CLEMSON, S.C. --- Clemson linebacker Corico Hawkins still isn't sure what happened in December: How could a Tigers defense that forced six Georgia Tech punts earlier in the season not stop the Yellow Jackets when it mattered most in the Atlantic Coast Conference title game?
For Georgia Tech's triple option attack, the answer's usually as simple as one, two, three -- pitch, dive and quarterback. The Yellow Jackets showed that to perfection last year's ACC championship game, driving 86 yards on 13 plays for the winning touchdown with 1:20 left in a 39-34 victory over the Tigers.

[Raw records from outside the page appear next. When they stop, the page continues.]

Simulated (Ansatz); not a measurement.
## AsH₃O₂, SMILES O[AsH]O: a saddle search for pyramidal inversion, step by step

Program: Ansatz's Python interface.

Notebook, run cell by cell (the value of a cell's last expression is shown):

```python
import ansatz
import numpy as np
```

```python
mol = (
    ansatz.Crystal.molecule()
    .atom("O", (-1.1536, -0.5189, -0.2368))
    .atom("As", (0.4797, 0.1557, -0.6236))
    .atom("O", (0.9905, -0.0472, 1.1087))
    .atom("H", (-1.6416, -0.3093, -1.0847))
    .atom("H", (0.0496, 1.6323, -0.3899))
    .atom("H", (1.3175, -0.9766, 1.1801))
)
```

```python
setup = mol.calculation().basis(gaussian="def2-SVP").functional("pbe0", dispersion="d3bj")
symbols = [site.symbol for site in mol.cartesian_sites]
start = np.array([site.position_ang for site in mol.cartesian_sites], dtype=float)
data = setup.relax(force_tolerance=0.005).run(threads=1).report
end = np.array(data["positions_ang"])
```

"We all know it's assignment football," Hawkins, a sophomore, said in repeating the words he and his teammates have heard all week. "If you've got the pitchman, you've got the pitchman. If you've got the diveman, you've got the diveman. If you've got the quarterback, you've got the quarterback. It's not as complex as you might think."
Then again, it's made Georgia Tech (5-2, 3-1 ACC) the league's top rushing offense and one of the most efficient scorers The Yellow Jackets go after their fifth consecutive victory over Clemson (3-3, 1-2) at Death Valley on Saturday.
Clemson came into the ACC championship game confident it could slow Georgia Tech as it had during the regular season. Instead, Georgia Tech scored on eight of its first nine possessions, turning the ball over on downs only once.
Clemson defensive coordinator Kevin Steele wants his players to wipe their memories clean and concentrate on technique. Steele spent the first half of his 30-year career scheming to stop the option.
He explained how the decisions made by Georgia Tech quarterback Joshua Nesbitt to keep the ball, pitch outside to a tailback or hand off straightahead to a fullback require more than half his defense to stop. That makes pressuring Nesbitt near impossible.
"We're already at six guys," Steele said. "There's only five left, so how exotic can you get?"